UN Renews Expert Mandate, Condemns Burma’s Rights Record Amidst Quake Disaster
27 March 2011: The United Nations Human Rights Council on Friday renewed for another year the mandate of Tomas Ojea Quintana, the independent rights expert entrusted to investigate the situation of human rights in Burma. But the world’s highest rights body also ‘strongly condemned’ the ongoing systematic violations of human rights and fundamental freedoms in military-ruled southeast Asian country.
The resolution, which was passed without a vote ‘as orally advised,’came on the heels of Thursday’s devastating earthquake in eastern Burma, which, according to local sources, has claimed more than more than 150 lives so far.
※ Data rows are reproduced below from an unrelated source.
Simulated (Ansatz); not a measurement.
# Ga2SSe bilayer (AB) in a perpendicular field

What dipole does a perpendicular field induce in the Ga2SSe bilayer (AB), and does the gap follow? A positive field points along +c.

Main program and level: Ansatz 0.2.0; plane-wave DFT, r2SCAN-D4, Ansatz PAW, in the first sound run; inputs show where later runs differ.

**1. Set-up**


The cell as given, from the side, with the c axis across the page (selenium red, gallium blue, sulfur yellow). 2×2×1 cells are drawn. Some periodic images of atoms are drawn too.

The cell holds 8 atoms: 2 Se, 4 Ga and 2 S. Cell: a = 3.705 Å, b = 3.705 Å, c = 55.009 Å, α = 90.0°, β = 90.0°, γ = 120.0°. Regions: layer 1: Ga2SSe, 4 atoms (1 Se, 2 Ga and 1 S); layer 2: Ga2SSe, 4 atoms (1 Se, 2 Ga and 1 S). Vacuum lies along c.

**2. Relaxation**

Introducing the resolution on behalf of the European Union (EU), Hungary, which currently holds the EU presidency, said that some of the reported human rights violations could constitute ‘crimes against humanity,’ and urged the ruling Burmese regime to investigate all reports of human rights violations and to ‘bring those responsible to justice.’
But the resolution stopped short of calling for a UN-led Commission of Inquiry (CoI) into serious breach of international human rights and humanitarian laws in Burma, a key recommendation made by the UN rights expert Mr Quintana in his latest report to the Human Rights Council on March 14.
So far 16 countries in the world have openly endorsed a UN Commission of Inquiry into alleged rights abuses in Burma. But while more states are already supportive of the CoI in principle, they have yet to publicly delcare their endorsement, waiting to see what transpires out of the ‘new’ Burmese governmrent, according to Burmese activists lobbying states during the Universal Periodic Review on Burma in January in Geneva.
Responding to the introduction of the resolution, Burmese delegate at the United Nations Thant Kyaw said “it [the resolution] pursued its political purpose by demanding the sovereign State to recognize a certain political group as well as to remove the impunity clause of the country’s Constitution.”
In a draft resolution circulated on March 18, 37 countires have called on the military regime to end impunity in Burma and to ‘halt discrimination against Rhohingya, Karen, Chin, Shan and Mon and other ethnic groups.’
In his report earlier this month, the UN rights expert specifically highlighed discrimination against the Chins, among other types of systematic discrimination against ethnic and religious minorities in Burma. In both his written report and oral statement to the Human Rights Council, the Argentinean lawyer said that the Chins are deprived of both their cultural and religious rights, in addition to being subject to a range of other human rights abuses.
China and Russia, the two countries that previously vetoed the Burma resolutions at the UN Security Council, opposed the resolution stating that they ‘could not join the consensus.’
But two of Burma’s Asean allies, Thailand and Malaysia endorsed the resolution despite some reservations.
Reciprocating condolences to victims of the natural disaster in Burma, Japanese delegate Kenichi Suganuma urged Burma to implement “recommendations from its Universal Periodic Review in January.”